- Opinion
- 10 Sep 19
The Cold War Caper
No less an authority than John LeCarré has called this the best true spy story he’s ever read and it’s hard to argue. Oleg Gordievsky came from a devoted KGB household – both his father and his brother were KGB officers and he followed in their footsteps - but the construction of the Berlin Wall and the brutal suppression of the Prague Spring in 1968 turned his head against “the blind obedience and the cowardice of the Homo Sovieticus.”

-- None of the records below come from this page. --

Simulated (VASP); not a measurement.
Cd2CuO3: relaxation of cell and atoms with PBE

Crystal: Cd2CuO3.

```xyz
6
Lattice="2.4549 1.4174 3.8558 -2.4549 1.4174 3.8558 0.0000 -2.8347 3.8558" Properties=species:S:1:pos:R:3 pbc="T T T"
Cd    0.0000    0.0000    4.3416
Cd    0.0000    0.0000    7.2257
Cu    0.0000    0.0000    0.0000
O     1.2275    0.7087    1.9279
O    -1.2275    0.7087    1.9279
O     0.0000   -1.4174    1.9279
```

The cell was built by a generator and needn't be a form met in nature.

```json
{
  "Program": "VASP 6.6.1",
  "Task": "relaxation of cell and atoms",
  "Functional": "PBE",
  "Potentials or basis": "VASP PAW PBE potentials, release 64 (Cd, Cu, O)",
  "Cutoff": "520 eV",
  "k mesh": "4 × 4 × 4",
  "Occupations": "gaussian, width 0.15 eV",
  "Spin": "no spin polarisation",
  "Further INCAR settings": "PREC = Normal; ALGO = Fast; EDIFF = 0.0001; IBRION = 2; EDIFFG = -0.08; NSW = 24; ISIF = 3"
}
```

A cultured man, his eyes are further opened when he gets a taste of western freedoms in Copenhagen and, after an extended courtship with MI6, he begins - for ideological reasons rather than material gain - sharing secrets with British intelligence. When he is posted to the shockingly paranoid London KGB offices matters intensify as the Brits conspire to have Gordievsky’s superiors removed from the country, allowing their man to climb ever higher, eventually becoming the head of station. There’s a strong argument to be made that Gordievsky was instrumental in pulling the world back from the brink of self-destruction and he provided vital insight into the madness at the heart of Soviet intelligence for western leaders like Reagan and Thatcher, who held him in very high esteem.
Thanks to meddling from a frustrated CIA officer, Aldrich Ames, Gordievsky is summoned back to Moscow and the story takes a different turn. The jig, it seems, is up. He’s drugged and interrogated but still manages to put MI6’s daring escape plan into action.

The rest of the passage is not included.